Unhealthy diversions, while having distracting qualities, are more driven. At a dinner party, you may have had the misfortune to be seated next to a non-stop talker –– ‘motor mouths’ as they’re called. They always speak with absolute authority, never have questions and can’t listen. They pause their monologues just long enough to chew the food they’ve just taken from their plate. The respite is painfully brief. Dinner party conversation should be pleasantly diverting. This kind is unhealthy, never fun. It’s fatiguing for everyone except the principles, who, remarkably, are the more energized for their windy excursions.

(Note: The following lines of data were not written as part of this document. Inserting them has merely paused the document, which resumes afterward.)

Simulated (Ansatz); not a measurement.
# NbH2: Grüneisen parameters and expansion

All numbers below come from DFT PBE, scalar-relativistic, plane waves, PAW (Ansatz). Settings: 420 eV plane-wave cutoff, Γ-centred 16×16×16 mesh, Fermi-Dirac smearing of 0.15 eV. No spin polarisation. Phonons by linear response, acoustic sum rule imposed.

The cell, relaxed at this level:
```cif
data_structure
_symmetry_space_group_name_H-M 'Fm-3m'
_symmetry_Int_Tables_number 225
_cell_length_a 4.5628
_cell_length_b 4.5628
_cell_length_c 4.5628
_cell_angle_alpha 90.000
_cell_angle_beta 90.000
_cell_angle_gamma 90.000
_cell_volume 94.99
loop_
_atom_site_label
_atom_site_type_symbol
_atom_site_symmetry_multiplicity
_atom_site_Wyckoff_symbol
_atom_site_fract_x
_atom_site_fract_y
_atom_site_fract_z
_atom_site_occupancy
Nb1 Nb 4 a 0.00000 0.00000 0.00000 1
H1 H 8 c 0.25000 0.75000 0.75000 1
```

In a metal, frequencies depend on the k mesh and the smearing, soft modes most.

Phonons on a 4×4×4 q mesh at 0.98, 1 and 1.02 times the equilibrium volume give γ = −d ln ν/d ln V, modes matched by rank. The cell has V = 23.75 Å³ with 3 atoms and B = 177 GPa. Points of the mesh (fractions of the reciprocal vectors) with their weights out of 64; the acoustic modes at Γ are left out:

I occasionally engage in a diversion that defies any category. I fidget. For no apparent reason, I get up from my chair and go to the window, look at my iPhone I’ve just put down, thumb through an old catalog I’ve seen several times or go to the fridge. I’ve learned how to manage that fidgetiness better than mindless diversion. I simply sit still with my feeling of edginess. I don’t try diverting the feeling with pointless activity, but instead watch my thoughts as they come and go, like viewing slides. Our own thoughts, when caught newly hatched, are amazing.
There is another kind of diversion. This diversion isn’t for escape, but for gaining perspective and maintaining our sanity while living in a mad house. Today, we live in a madhouse. Don’t think so? Consider this –– a typical news item we might read.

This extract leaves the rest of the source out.